Mark Kenber, CEO of The Climate Group, told the organization’s 10th anniversary conference in London that, in response to the Intergovernmental Panel on Climate Change’s (IPCC) call to accelerate investment in clean technologies, it was working with companies on a range of new initiatives to scale up climate finance, develop low carbon business models, and help governments replicate proven emissions reduction policies. He unveiled plans to recruit more companies to commit to a 100 percent renewables target by 2020, a new smart homes initiative, a programme to enable access to clean energy in rural India, accelerating the take-up of LED street lighting across cities, a major summit in China to promote networking among global cleantech businesses, and working with the UN Secretary General on a series of events around September’s Climate Summit in New York.

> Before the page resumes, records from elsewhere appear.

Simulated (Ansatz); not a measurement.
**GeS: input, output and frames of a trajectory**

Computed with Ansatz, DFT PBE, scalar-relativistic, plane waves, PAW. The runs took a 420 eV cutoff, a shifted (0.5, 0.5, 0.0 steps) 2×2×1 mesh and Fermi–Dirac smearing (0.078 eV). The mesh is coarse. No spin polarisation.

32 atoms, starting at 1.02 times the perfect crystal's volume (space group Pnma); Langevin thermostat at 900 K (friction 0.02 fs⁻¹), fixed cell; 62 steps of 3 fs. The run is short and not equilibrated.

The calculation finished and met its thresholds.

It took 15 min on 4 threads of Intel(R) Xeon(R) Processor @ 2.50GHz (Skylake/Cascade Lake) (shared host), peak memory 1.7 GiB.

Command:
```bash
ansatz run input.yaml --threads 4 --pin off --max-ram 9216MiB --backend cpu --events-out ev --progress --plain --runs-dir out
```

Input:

The Climate Group – launched exactly 10 years ago to work with businesses and governments to promote the positive business case around clean energy and technology – said the IPCC’s call for a ‘clean revolution’ was within reach. “About 80 percent of the energy, technology, finance and policy needed to make the transition to a low carbon economy is already in place,” said Mark Kenber. “We need to focus on scaling up and replicating the proven solutions. It’s a no-brainer for any smart business or political leader. The global clean tech market is already worth over US$2.5 trillion, and will grow to more than US$5 trillion in size within the next 10 years – about the same as the GDP of Germany and France combined.”
Speaking at the first major international conference of business and political leaders since the publication of the IPCC Working Group III report, UK Secretary of State for Energy & Climate Change, Rt Hon Ed Davey MP, said that businesses were key to delivering emissions reductions before a new global treaty comes into force. He said: “As The Climate Group has consistently demonstrated, there is a huge business opportunity for those who grasp the green mantle. For a business to gamble that climate change won’t happen just doesn’t make commercial sense. No boardroom worth its salt can avoid making the long-term risk assessments climate change threats require.”
Addressing the audience via video, the First Minister of Scotland, Rt Hon Alex Salmond MSP, highlighted that global corporations were investing in Scotland and transforming it into a world-leading hub of wave, tidal and offshore wind energy. He said: “Our renewable energy targets aren’t just good for the environment, they’re good for the economy. They provide certainty for business and investors. Billions of pounds are being invested in infrastructure, and thousands of jobs are being created.”
In spite of the federal government’s current stance, the Premier of South Australia, Hon Jay Weatherill MP, announced that his state government was hitting its 2020 renewable energy target of 33 percent six years early, and that the state’s GDP had jumped 65 percent since it had decided to adopt the goal of building a low carbon economy. He stated: “Since 2003, there has been $5.5 billion in investment in renewable energy with some $2 billion, or 40 percent, occurring in regional areas.”
Suresh Prabhu, Ex-Federal Cabinet Minister of Industry, Energy, Environment and Forests, Chemicals and Fertilizers, Heavy Industry & Public Enterprises, Government of India, said: “When it comes to the impacts of climate change, millions of people across India are already being affected. In our efforts to mitigate the effects of climate change, protect our livelihoods and people, India needs to take a proactive leadership role. There is incredible potential for India to become a hub for low carbon initiatives that will create jobs, lift people out of poverty, and increase access to education and health services for millions of Indians.”
Richard Kinley, Deputy Executive Secretary of the UNFCCC (United Nations Framework Convention on Climate Change) told the conference: “This moment is our opportunity to create the future we want and need. The Paris agreement needs business and subnational government to show without doubt that the transition is doable, and the solutions are better than the problem. Clearly Paris needs you, but what is also clear is that you need Paris. We must inspire each other to act, to be bold and ambitious.”
The Climate Group is an award-winning, international non-profit. Our goal is a prosperous, low carbon future.